Radboud University (NETHERLANDS)
About this paper:
Appears in: EDULEARN21 Proceedings
Publication year: 2021
Pages: 8937-8945
ISBN: 978-84-09-31267-2
ISSN: 2340-1117
doi: 10.21125/edulearn.2021.1798
Conference name: 13th International Conference on Education and New Learning Technologies
Dates: 5-6 July, 2021
Location: Online Conference
Recent findings about the development of writing skills by Dutch children in primary school show an alarming decrease in spelling proficiency in 2019 with respect to 2009. These results raise concerns about the quality of spelling education and calls for innovative solutions. Insights into which spelling errors are most common and problematic would help design such solutions, but so far this type of large scale quantitative research has not been conducted.

A recently realized corpus of handwritten texts by elementary school children, BasiScript (Tellings et al., 2018), makes this kind of innovative, quantitative research possible. In the present study we use this corpus to address the following research question: which spelling principles are most frequently violated in texts written by sixth graders? Spelling principles are rules that children need to master to write Dutch texts flawless.

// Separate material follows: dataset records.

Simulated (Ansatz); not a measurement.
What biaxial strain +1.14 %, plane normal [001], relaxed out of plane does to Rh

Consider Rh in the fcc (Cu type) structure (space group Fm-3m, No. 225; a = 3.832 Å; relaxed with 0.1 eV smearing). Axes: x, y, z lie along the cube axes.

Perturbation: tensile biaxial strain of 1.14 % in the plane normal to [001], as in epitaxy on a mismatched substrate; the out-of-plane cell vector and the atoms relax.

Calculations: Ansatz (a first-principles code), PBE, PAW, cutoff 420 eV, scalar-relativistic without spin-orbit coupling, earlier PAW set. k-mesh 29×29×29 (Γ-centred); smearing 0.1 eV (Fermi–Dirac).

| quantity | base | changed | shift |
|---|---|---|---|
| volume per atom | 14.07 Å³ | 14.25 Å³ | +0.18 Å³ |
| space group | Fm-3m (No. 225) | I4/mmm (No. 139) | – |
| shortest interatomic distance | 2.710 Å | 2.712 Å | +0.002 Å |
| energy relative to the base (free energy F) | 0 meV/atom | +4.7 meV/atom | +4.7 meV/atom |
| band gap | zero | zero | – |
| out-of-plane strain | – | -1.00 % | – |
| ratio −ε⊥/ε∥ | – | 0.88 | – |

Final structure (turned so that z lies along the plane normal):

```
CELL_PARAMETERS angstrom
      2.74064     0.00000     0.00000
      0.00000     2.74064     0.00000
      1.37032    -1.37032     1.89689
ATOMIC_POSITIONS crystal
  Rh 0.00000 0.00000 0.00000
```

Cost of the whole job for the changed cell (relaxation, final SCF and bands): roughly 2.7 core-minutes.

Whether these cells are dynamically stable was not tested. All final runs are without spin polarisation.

To answer this question, we developed an automatic spelling error detection and annotation algorithm that we applied to the BasiScript corpus. Present in BasiScript are digitized (i.e., typed) versions of the original handwritten texts, which include spelling errors (“hypothesis texts”), and corrected versions (“reference texts”). Together with word properties of the corrected texts, like lemmas, part-of-speech tags and morphemes, these two versions constitute the input to the algorithm.

The spelling error detection and annotation algorithm first aligns the reference and hypothesis texts, this alignment is split into words and spelling errors are then detected in these words. We define a spelling error as a Phoneme-Corresponding Unit (PCU) that is substituted, deleted or inserted. A PCU is a sequence of graphemes that corresponds to one phoneme (Laarmann-Quante, 2016). For example: huis (house) contains three PCUs: h, ui and s.

These spelling errors are then annotated with the spelling principle that is violated. Therefore, we use a mutually exclusive annotation scheme that is largely based on the one by Horbach-Kleijnen (1997) and adapted to the orthographic properties of Dutch. Using this scheme, we obtain two spelling error annotation layers: one for case-sensitive errors and one for case-insensitive errors. In addition, we add a third annotation layer describing for some PCUs in the reference which spelling principle should be applied to write them correctly. In this way, we gain insight into the percentage of times that a certain spelling principle is applied (in)correctly.

Preliminary results reveal that older children produce longer texts, that most errors in sixth grade fall in the syntax category and that, for most error categories, the number of errors decreases over time. Error categories for which this trend is not visible are hyphens, accented letters, compounds and verb suffixes. The present approach allows quantitative analyses of spelling proficiency that have so far not been possible. In the future, these algorithms could be employed in computer applications that provide detailed feedback that not only indicates which letters are incorrect, but also why they are incorrect.
BasiScript corpus, Spelling errors, Dutch language, Phoneme-Corresponding Units, Alignment, Spelling principles, Elementary school.